What we did hear all morning were considered, well-reasoned and articulated talks – massive credit to the speakers for a super job. If you’ve ever wondered – it’s not easy up there.
Is it just me or are buzzwords sounding really young these days? Wouter Oosting of CBRE Workplace managed to gift us “corporate athlete” in the first five minutes. He has read 120 studies to arrive at his proposition so clearly has a really long commute. We are at an interesting paradox where we are at one end of the spectrum seriously and rightly focussed on the increase in, and devastating effects, of stress, and at the other intent on wringing the last ounce of performance out of people in the workplace. Wouter concluded that sugar is bad – while what is good are plants, daylight, relaxation and activity.

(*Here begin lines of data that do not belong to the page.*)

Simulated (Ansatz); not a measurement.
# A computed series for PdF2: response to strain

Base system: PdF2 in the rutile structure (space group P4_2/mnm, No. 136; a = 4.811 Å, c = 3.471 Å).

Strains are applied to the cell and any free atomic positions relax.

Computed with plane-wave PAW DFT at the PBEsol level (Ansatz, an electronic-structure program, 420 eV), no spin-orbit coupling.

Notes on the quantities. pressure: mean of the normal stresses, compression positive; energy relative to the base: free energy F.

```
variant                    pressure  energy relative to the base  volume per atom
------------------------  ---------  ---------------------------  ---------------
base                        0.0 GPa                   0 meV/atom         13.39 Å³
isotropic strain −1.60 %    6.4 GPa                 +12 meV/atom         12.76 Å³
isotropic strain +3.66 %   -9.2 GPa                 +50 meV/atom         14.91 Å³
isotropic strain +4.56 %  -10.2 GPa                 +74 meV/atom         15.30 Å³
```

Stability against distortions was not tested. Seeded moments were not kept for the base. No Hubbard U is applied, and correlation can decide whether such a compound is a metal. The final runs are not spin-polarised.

A warning though. We are not “corporate athletes”. It’s a dangerous expression. As Dean Judge tweeted during proceedings – talks about maginal gains often miss the fact that we haven’t had years of elite sports coaching. We won’t be coming to work in metaphorical tiny shorts and spikes. We are just people trying to create a decent life for ourselves. We will have the good stuff, we’ll try and control the bad stuff (promise). The good stuff will help us feel and work better, which will benefit the organisation, and respects the dignity of humanity which organisations should be doing anyway. The rest is a bonus. The key question is, that the study has not answered, is whether an undue focus on performance with the lexicon of performance and monitoring technology, even with the good stuff added, will increase workplace stress. Perhaps if we use the lexicon of dignity and respect, and add the good stuff because it’s the right thing to do, we may find a longer-term and less harmful outcome. The use of “performance” is one of those terms we have adopted and repeat endlessly without questioning the impact. We may need to have a think.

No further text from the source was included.